Nested loop summation in 2D using OpenCL

I have recently started working with OpenCL in C++ and I'm trying to fully understand how to use 2D and 3D NDRange. I'm currently implementing Inverse Distance Weighting in OpenCL, but my problem is general.

Below is the serial function to compute the weights and it consists of a nested loop.

void computeWeights(int nGrids, int nPoints, double *distances, double *weightSum, const double p) {

    for (int i = 0; i < nGrids; ++i) {
        double sum = 0;
        for (int j = 0; j < nPoints; ++j) {
            double weight = 1 / pow(distances[i * nPoints + j], p);
            distances[i * nPoints + j] = weight;
            sum += weight;
        }
        weightSum[i] = sum;
    }
}

What I would want is to implement the above function using a 2D NDRange, the first being over nGrids and the second over nPoints. What I don't understand, though, is how to handle the summation of the weights into weightSum[i]. I understand that I may have to use parallel sum reduction, somehow.

Solution

When dispatching a kernel with a 2D global workspace, OpenCL creates a grid of work-items. Each work-item executes the kernel and gets unique ids in both those dimensions.

(x,y)|________________________
     | (0,0) (0,1) (0,2) ...
     | (1,0) (1,1) (1,2)
     | (2,0) (2,1) (2,2)
     | ...

The work-items are also divided into groups and get unique ids within those work-groups. E.g. for work-groups of size (2,2):

(x,y)|________________________
     | (0,0) (0,1) (0,0) ...
     | (1,0) (1,1) (1,0)
     | (0,0) (0,1) (0,0)
     | ...

You can arrange the work-groups, so that each one of them performs a reduction.

Your SDK probably has samples, and a parallel reduction will be one of them.

To get you started, here is a kernel that solves your problem. It's in its simplest form, and works for a single work-group per row.

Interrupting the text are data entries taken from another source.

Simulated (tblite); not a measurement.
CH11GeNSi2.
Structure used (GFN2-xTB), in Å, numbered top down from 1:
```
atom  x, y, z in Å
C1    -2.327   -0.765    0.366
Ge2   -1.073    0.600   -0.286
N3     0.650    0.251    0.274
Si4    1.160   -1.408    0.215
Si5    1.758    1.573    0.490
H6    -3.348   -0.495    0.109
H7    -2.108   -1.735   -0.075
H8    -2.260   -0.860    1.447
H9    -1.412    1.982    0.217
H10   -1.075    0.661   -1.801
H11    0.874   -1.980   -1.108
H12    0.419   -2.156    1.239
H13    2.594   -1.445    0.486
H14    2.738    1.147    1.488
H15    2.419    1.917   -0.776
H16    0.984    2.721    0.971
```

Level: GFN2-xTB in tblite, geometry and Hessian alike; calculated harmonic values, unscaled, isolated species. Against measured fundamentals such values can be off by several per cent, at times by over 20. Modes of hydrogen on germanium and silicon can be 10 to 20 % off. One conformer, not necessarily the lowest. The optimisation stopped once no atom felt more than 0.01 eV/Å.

// cl::NDRange global(nPoints, nGrids);
// cl::NDRange local(nPoints, 1);
// cl::Local data(nPoints * sizeof (double));
kernel
void computeWeights(global double *distances, global double *weightSum, local double *data, double p)
{
    uint nPoints = get_global_size(0);

    uint j = get_global_id(0);
    uint i = get_global_id(1);
    uint lX = get_local_id(0);

    double weight = 1.0 / pow(distances[i * nPoints + j], p);

    distances[i * nPoints + j] = weight;

    data[lX] = weight;

    for (uint d = get_local_size(0) >> 1; d > 0; d >>= 1)
    {
        barrier(CLK_LOCAL_MEM_FENCE);
        if (lX < d)
            data[lX] += data[lX + d];
    }

    if (lX == 0) 
        weightSum[i] = data[0];
}

Each row of work-items (i.e. each work-group) computes the weights (and their sum) for grid i. Each work-item computes a weight, stores it back to distances, and loads it onto local memory. Then each work-group performs a reduction in local memory, and finally the result gets stored in weightSum.